No sane person threw a party in Bucharest when Viktor Orban lost. But they probably should have been paying closer attention because Orban’s defeat in Hungary could end up costing Romania billions of euros it simply doesn’t have.
Let’s start with a number: €4.5 billion. That is Romania’s share of the guarantee on the EU’s €90 billion loan to Ukraine. In theory, Ukraine repays the loan from Russian war reparations once the conflict ends. But here is the problem with that reasoning: what if Russia never pays? What if the war drags on for a decade, reparations never materialize, and the bill lands squarely on the guarantor countries? Romania will then have to go out and borrow €4.5 billion on financial markets, the way it always does, at rates that, once interest is factored in, could balloon that figure to nearly €9 billion over time.

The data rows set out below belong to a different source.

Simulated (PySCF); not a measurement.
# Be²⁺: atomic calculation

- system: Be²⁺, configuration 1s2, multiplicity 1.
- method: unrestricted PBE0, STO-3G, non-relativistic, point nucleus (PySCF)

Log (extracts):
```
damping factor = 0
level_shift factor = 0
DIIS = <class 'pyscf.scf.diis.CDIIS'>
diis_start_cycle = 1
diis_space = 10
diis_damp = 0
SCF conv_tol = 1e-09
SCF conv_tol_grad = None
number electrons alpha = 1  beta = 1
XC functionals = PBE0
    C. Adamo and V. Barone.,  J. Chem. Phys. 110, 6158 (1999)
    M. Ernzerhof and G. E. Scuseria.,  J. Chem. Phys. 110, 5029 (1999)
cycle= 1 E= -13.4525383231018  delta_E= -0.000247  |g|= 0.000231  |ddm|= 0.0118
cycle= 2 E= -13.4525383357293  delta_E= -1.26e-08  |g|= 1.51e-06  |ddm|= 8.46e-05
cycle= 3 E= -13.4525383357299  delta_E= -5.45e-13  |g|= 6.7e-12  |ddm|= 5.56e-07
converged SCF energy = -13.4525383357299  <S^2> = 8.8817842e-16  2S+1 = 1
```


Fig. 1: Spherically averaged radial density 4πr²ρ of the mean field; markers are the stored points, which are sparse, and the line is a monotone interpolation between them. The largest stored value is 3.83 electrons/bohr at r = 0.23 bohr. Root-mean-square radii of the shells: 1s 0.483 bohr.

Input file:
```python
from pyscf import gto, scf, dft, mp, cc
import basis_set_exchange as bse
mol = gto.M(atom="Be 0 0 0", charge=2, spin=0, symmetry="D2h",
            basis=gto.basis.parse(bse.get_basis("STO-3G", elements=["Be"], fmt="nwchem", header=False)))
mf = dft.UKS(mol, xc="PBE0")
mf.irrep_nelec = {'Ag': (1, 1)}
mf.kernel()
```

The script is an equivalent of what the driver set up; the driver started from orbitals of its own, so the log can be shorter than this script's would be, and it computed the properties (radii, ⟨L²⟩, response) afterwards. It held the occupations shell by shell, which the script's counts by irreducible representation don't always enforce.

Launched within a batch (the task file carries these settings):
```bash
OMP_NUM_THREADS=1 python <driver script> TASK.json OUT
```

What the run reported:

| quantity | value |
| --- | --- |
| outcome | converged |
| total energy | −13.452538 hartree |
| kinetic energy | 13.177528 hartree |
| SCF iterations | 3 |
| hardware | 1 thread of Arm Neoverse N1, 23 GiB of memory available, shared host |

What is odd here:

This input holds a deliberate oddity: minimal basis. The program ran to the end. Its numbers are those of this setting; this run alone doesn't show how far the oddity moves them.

Meanwhile, Hungary under Orban refused to enter this guarantee scheme altogether. So did the Czech Republic and Slovakia. They watched from the sidelines, took no financial risk, and paid nothing. Orban used his veto as a crude chip to keep Russian oil flowing through the Druzhba pipeline into Hungary. Now that Magyar has won, the expectation is that Zelensky will agree to reopen the Druzhba pipeline in exchange for Hungary dropping its veto. Hungary gets cheap Russian oil. Romania gets a €4.5 billion liability. This is what happens when you negotiate without leverage.
Peter Magyar’s supporters danced in the streets of Budapest. But the euphoria faded fast. Before Magyar could even formulate a coherent foreign policy, Brussels had already drafted the terms of his new reality. European Commission President Ursula von der Leyen wasted no time. Speaking at a press conference in Brussels on April 13, she announced that work would begin immediately with the new Hungarian government to unlock the €35 billion in EU funds frozen under Orban, but only under conditions. A reported list of 27 measures awaits Magyar’s signature: reversing constitutional changes, adopting the EU’s asylum rules (for which Hungary has already paid €900 million in penalties for non-compliance), fully embracing Brussels’ gender agenda, and lifting the veto on the €90 billion Ukraine loan. The message from Brussels was clear: “Welcome to the European family, now here is your to-do list.”
This is the paradox that should make every Romanian citizen uncomfortable. When Orban was in power, von der Leyen was apparently willing to release Hungarian funds simply in exchange for dropping the Ukraine loan veto. One condition. One deal. That was the price to bring Hungary back into the fold. Now that the “right” politician is in office, the list of conditions has exploded.
While Hungary negotiated fiercely to protect its interests, Romania’s Prime Minister Ilie Bolojan has been moving in the opposite direction. In a recent interview with the French publication Le Figaro, Bolojan stated that he supports deeper EU integration, faster decision-making, and that he does not believe unanimity voting should be maintained in the EU. In plain language: he is in favor of eliminating Romania’s right to veto EU decisions. The backlash was immediate and justified. Foreign policy expert Ștefan Popescu, former Secretary of State at the Ministry of Foreign Affairs, warned that this position is structurally dangerous for a country like Romania. “For a state like Romania with limited influence in the EU’s decision-making architecture, without the capacity to build alliances and without membership in a powerful regional format, the veto right represents the only instrument through which Bucharest can transform its presence into any kind of influence,” Popescu wrote.
His warning is not theoretical. Without unanimity voting, EU foreign policy decisions would be made by qualified majority. Meaning that France, Germany, and a handful of other large member states would effectively determine Europe’s direction. Countries like Romania, which already function more as implementation spaces for decisions made elsewhere, would lose their last formal mechanism to push back. Von der Leyen has been pushing this agenda since at least her 2025 State of the Union address, framing it as necessary efficiency reform. But efficiency for whom? Certainly not for countries on the EU’s eastern periphery.
Romania is guaranteeing €4.5 billion of a Ukraine loan while Hungary guaranteed zero. Romania’s PM is publicly endorsing the elimination of the one institutional tool that gives small member states any real negotiating power. And Romania sits with a stretched budget, chronic deficit pressures, and limited fiscal room to absorb a multi-billion euro shock if Ukraine’s reconstruction does not proceed as planned.
There is a Romanian saying that roughly translates: “the wolf changes its fur, but not its nature.” Brussels has changed its interlocutor in Budapest. The architecture of power, however, remains exactly the same. And Romania, as Popescu put it, risks becoming nothing more than “a simple space for implementing decisions made elsewhere”, paying billions for a war it did not start, under terms it did not negotiate, while giving away the only tool it had to say no.